The fact that the lawyers may have been speaking in code occurred to those drafting the Construction Industry Model Arbitration Rules (CIMAR), designed to operate in conjunction with the 1996 Arbitration Act. The act trotted out the mantra that the award of costs should follow the event.

CIMAR obligingly translated this into 'costs should be borne by the losing party'.

When Lord Woolf came to rewrite the Civil Procedure Rules, studiously avoiding Latin and other lawyers' codes, he explained that the general rule was: 'The unsuccessful party will be ordered to pay the costs of the successful party.'

By now you are probably getting the idea. Unlike other jurisdictions, where the parties bear their own costs irrespective of the outcome, the award of costs makes litigation something of a gamble. And the game is double or quits. If you win the litigation you recover your reasonable costs. If you lose, you bear your own costs and pay the victor theirs. Of course, you can only guess at the final figure, as you have no idea of the size of other side's stake. And if you factor in any uncertainty as to the outcome, the game looks less like dice and more like roulette.

Lord Woolf, recognising that this could put punters off, introduced various innovations designed to even out the odds.

He was particularly keen to move away from the notion that any success, however small, would be sufficient to hit the costs jackpot.

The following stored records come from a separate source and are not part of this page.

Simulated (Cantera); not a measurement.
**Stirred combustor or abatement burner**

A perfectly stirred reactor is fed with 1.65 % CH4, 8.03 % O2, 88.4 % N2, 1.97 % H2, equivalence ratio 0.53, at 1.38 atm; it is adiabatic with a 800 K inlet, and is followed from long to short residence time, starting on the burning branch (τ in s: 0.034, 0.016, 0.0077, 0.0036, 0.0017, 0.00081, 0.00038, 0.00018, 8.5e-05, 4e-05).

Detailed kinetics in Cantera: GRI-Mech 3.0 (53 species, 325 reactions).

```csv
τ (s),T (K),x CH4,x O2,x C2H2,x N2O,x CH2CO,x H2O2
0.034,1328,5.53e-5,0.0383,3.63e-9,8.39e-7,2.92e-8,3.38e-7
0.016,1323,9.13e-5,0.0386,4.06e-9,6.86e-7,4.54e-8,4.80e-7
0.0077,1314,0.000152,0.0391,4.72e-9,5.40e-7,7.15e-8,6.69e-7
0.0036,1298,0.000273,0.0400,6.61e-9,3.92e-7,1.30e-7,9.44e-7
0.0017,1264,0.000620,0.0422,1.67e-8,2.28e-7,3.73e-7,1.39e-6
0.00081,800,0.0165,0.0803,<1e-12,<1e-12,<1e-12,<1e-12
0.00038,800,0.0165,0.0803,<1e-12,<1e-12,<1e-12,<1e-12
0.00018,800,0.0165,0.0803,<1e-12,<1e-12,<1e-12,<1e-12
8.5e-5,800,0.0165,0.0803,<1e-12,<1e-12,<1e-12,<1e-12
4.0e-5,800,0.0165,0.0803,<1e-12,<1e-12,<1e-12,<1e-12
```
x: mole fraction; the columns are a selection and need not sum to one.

Now, when deciding who should pay, the courts can weigh in the balance of the reasonableness of the allegations and the extent of the success. They also have more flexibility when deciding how much, and can reduce the overall prize or penalise bad gamesmanship.

All this came into play in the case of Hooper v Biddle & Co (Judgment 11.10.06). The claimant sued its solicitors for £3.75 million. By the time the action came to trial it was claiming £350,000. The day before the trial the claimant settled for £38,000. It claimed victory and wanted its costs prize of £120,000.

The defendant argued that the claim was grossly inflated and fundamentally flawed. It had settled for such a tiny fraction of the claim that it considered it should not count as a victory at all.

The judge agreed that the claimant was not the effective winner. In fact, when viewed in the light of the costs incurred to achieve it, the settlement for only 1 per cent of the claim could be seen as a failure. In order to reflect this measure of the claimant's success, the court made no order as to costs. The claimant did not win the jackpot. Instead, it lost its stake.